I'm writing a Boolean Tic Tac Toe method that checks for a winner through diagonals and crosses. I've got it working, but it seemed really inefficient and unnecessarily redundant; I can't think up of a way to simplify it. Can you guys see a way? Thanks!

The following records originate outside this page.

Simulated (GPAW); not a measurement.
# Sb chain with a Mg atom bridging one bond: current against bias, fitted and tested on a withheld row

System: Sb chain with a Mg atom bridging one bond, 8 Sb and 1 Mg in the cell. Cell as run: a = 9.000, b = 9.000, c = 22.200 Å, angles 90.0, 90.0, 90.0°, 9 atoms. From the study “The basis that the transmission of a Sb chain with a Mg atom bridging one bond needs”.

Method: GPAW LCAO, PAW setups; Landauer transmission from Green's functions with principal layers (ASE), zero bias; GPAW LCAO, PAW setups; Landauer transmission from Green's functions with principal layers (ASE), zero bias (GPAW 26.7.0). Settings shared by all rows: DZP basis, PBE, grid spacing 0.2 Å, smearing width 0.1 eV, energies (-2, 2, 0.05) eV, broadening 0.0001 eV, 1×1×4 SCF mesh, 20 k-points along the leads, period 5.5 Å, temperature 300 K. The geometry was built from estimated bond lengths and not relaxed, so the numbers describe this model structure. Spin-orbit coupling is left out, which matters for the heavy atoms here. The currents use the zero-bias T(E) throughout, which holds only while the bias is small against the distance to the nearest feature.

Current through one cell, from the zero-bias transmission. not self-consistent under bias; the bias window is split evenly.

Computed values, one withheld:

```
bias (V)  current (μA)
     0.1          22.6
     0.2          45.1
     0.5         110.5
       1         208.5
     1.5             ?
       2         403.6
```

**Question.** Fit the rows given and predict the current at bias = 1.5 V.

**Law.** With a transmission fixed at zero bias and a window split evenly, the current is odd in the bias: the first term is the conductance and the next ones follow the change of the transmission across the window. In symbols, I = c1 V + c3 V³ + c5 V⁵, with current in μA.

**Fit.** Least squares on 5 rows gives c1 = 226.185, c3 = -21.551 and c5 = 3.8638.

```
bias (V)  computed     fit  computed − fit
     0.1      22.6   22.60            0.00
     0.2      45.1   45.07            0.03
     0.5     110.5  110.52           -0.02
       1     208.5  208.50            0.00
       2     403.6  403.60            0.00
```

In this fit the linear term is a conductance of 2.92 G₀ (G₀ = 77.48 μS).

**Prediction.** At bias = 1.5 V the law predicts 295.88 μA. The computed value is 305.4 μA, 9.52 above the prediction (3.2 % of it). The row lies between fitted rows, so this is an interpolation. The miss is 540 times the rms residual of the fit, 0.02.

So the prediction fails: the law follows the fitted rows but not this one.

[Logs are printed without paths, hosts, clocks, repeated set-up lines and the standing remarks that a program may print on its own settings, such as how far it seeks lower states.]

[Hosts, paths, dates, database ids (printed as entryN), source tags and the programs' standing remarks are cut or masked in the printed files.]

public boolean winner(int player)
{
int count = 0;
for(int r=0;r<3;r++){ // top left to bottom right
if(board[r][r].getPlayer()==player){
count++;
}
}
if(count==3){
return true;
}else{
count = 0;
int c = 2;
for(int r=0;r<3;r++){ // top right to bottom left
if(board[r][c--].getPlayer()==player){
count++;
}
}
}
if(count==3){
return true;
}else{
count = 0;
for(int r=0;r<3;r++){ // top to bottom from col 0
if(board[r][0].getPlayer()==player){
count++;
}
}
}
if(count==3){
return true;
}else{
count = 0;
for(int r=0;r<3;r++){ // top to bottom from col 1
if(board[r][1].getPlayer()==player){
count++;
}
}
}
if(count==3){
return true;
}else{
count = 0;
for(int r=0;r<3;r++){ // top to bottom from col 2
if(board[r][2].getPlayer()==player){
count++;
}
}
}
if(count==3){
return true;
}else{
count = 0;
for(int c=0;c<3;c++){ // left to right from row 0
if(board[0][c].getPlayer()==player){
count++;
}
}
}
if(count==3){
return true;
}else{
count = 0;
for(int c=0;c<3;c++){ // left to right from row 1
if(board[1][c].getPlayer()==player){
count++;
}
}
}
if(count==3){
return true;
}else{
count = 0;
for(int c=0;c<3;c++){ // left to right from row 2
if(board[2][c].getPlayer()==player){
count++;
}
}
}
if(count==3){
return true;
}
return false;
}